Water is a theme that runs through our two readings today. In the first reading from Ezekiel 47, the Angel of the Lord shows Ezekiel a trickle of water flowing out from the temple. The farther they get from the temple, the greater the flow, until the water becomes a large river, teeming with abundant life. This can be an analogy of the Church. It all started with just the Twelve ( a trickle) and now stretches across the earth, flowing and bringing life (Christ) to all the earth. In the Gospel reading from John 5, we see another healing.
Jesus sees a man at the pool of Bethesda. The people believed that these were healing waters. When the water was stirred up, people would be healed. This man, who had been ill for 38 years, could never make it into the water on time. So Jesus asks him, “Do you want to be well?” He then heals him, on a sabbath, no less. This is when the Jews began to persecute him, because he had done this on a sabbath.

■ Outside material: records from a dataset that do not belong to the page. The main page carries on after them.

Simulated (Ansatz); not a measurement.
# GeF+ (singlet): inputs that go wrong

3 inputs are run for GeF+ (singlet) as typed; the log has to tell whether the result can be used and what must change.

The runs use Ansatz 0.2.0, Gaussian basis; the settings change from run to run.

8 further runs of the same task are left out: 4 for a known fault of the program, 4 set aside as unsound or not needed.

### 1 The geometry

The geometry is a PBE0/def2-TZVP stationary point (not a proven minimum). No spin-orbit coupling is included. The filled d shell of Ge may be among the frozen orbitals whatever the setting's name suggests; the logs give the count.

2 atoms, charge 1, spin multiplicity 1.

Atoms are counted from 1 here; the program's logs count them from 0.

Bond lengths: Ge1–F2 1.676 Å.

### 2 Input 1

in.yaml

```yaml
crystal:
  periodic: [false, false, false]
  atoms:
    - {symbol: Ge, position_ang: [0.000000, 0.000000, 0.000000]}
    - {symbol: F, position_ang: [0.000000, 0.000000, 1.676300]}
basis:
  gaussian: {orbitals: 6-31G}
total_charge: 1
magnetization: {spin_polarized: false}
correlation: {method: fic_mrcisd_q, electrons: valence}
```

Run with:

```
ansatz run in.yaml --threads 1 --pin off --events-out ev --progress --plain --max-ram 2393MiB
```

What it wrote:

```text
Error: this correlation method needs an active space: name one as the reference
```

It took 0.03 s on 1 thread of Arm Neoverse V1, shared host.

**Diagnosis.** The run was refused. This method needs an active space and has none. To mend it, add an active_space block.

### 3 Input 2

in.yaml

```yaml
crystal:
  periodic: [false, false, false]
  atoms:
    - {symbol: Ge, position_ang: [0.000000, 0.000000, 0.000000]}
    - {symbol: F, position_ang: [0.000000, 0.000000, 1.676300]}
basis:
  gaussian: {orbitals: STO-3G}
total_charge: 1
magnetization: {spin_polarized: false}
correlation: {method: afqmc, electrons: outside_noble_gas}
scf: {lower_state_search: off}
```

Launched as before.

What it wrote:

“Do you want to be well?” This seems like a rhetorical question, doesn’t it? I mean, what is the guy going to say? “No, I like being sick. I’ll just stay like this. But thanks for asking!” As ridiculous as that may sound, I’m afraid that’s just what so many people reply to Jesus. Because when it comes to the sickness of sin, being made well would require a change of life, a change of heart, repentance. And, too often, we don’t want that. We fool ourselves into thinking that a life of sin really isn’t so bad. Besides, it’s much easier this way. So, thanks anyway, Jesus! I’ll just continue on with the way I’m going. That whole “living life to the full” thing is probably overrated anyway. How sad…
Father, give us the grace to recognize the fact that we are sick. Heal us of the sickness of sin. Through your Son, Jesus Christ, make us well. Amen.